Most of the prior work on item embedding exploit the co-occurrence of items in a sequence as the main signal for learning the representation. One disadvantage of this approach is that it fails to incorporate rich structured information associated with the embedded items. For example, in the travel domain, where we seek to embed hotels and other travel-related entities, it could be helpful to encode explicit information such as user ratings, star ratings, hotel amenities, and location in addition to implicit information encoded in the click-stream.
In this work, we propose an algorithm for learning hotel embeddings that combines sequential user click information in a word2vec approach with additional structured information about hotels. We propose a neural architecture that adopts and extends the skip-gram model to accommodate arbitrary relevant information of embedded items, including but not limited to geographic information, ratings, and item attributes. In experimental results, we show that enhancing the neural network to jointly encode click and supplemental structured information outperforms a skip-gram model that encodes the click information alone. The proposed architecture also naturally handles the cold-start problem for hotels with little or no historical clicks. Specifically, we can infer an embedding for these properties by leveraging their supplemental structured metadata.
Compared to previous work on item embeddings, the novel contributions of this paper are as follows:
We propose a novel framework for fusing multiple sources of information about an item (such as user click sequences and item-specific information) to learn item embeddings via self-supervised learning.
We generate an interpretable embedding which can be decomposed into sub-embeddings for clicks, location, ratings, and attributes, and employed either as separate component embeddings or a single, unified embedding.
It is also dynamic, meaning it is easy to reflect future changes in attributes such as star-rating or addition of amenities in the embedding vectors without retraining.
We address the cold-start problem by including hotel metadata which are independent of user click-stream interactions and available for all hotels. This helps us to better impute embeddings for sparse items/hotels.
We show significant gains over previous work based on click-embedding in several experimental studies.

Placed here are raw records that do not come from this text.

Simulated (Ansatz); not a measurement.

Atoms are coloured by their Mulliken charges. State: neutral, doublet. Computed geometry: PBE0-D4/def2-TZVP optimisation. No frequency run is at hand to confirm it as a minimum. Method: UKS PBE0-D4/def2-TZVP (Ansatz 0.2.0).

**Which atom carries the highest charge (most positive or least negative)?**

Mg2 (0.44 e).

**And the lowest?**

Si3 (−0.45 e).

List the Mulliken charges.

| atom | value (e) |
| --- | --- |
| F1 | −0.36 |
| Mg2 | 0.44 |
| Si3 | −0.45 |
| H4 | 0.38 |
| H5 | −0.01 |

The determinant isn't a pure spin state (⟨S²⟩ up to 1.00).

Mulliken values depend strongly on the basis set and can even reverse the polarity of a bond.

The structure of the remainder of this paper is as follows. Section 2 gives an overview of some of the recent works on neural embedding. Section 3 provides details of the proposed framework, including the neural network architecture, training methodology, and how the cold-start problem is addressed. In Section 4, we present experimental results on several different tasks and a comparison with previous state-of-the-art work. Section 5 concludes the paper.
2 Related Work
Recommendation is an inherently challenging task that requires learning user interests and behaviour. There has been a significant body of research on advancing it using various frameworks [pazzani2007content, liu2010personalized, ziesemer2011know, agarwal2013content, guerraoui2017sequences]. Learning a semantic representation/embedding of the items being recommended is a critical piece of most of these frameworks.
Deep learning models have been widely used for learning embeddings [wang2018attention, wu2019session, sadeghian2016temporal]. One prominent use case is learning product embeddings for e-commerce. In [prod2vec, barkan2016item2vec], the authors develop an approach based on the skip-gram model [word2vec], frequently used in natural language processing. They leverage users’ purchase histories obtained from their e-mail receipts to learn a dense representation of products. Each user’s complete purchase history is represented as a sequence, which is treated as a sentence in which the items are considered words.
In more recent work [airbnb], the authors use the skip-gram framework to learn embeddings for vacation rental properties. They extend the ideas in [prod2vec] to take into account a user’s click stream data during a session. A key contribution of their method is the modification of the skip-gram model to always include the booked hotels in the context of each target token, so that special attention is paid to bookings. They also improve negative sampling by sampling from the same market, which leads to better within-market listing similarities. Nevertheless, their model relies exclusively on large amounts of historical user engagement data, which is a major drawback when such data are sparse.
In another relevant work, [youtube], authors propose a framework for YouTube video recommendation which fuses multiple features (e.g., video watches, search tokens, geo embeddings) into a unified representation via a neural architecture. They then use these embeddings for candidate generation and ranking. The main limitation of this work is that the individual embeddings are learned separately, and then combined via a neural network to perform classification.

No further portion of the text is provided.